We rely heavily on memcache and are serving a few billion requests per month. We have 5 memcache servers. Last night, we saw an 25% increase in our traffic. The graphs show that requests and data transfered by each memcache increased and made them crash. It started a chain reaction and each memcache server crashed one after another (Load per server increased).
We found no logs in syslog, messages, memcache log file (Verbose settings was off).
I have two questions:
How can I find out why exactly this happened. If load is an issue for memcache, is there any documentation on how much a normal memcache (running on decent config) can handle. How can I increase this value.
How can I ensure they never go down again. It eventually impacted our mysql servers and replication and impacted a lot of other related services. Do I need more memcache servers?
I started my memcache using this init.d script: http://pastebin.com/wfMnB4ta where ENABLE_MEMCACHE is YES in /etc/default/memcached
/usr/share/memcached/scripts/start-memcached: http://pastebin.com/LaUugXye
Thanks
I'm going to guess that you run version 1.4.5 or older.

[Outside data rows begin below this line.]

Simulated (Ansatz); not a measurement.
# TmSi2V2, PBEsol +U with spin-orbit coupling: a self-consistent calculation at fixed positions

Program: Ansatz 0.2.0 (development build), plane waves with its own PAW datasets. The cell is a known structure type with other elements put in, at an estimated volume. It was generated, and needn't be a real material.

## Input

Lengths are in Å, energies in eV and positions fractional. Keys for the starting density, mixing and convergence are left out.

Since you mention an increase in traffic, then a sudden exit:
If you ever experience a crash, the first thing to do is make sure you're on the latest stable release. If you still experience crashes, the best thing to do is to contact the actual mailing list or file a bug report with information, rather than get lucky with a maintainer seeing this via a twitter search.
Doing periodic upgrades to match the latest stable can help you avoid having your whole cluster crash in the future.
You should also work out some kind of structural solution to deal with similar problems. For example, if you notice that the response time on requests is increasing, reduce the number of requests. You can do this various ways, including disabling non-essential services.
This particular failure would likely not have been avoidable though. There's not much you can about a failure causing increasing load.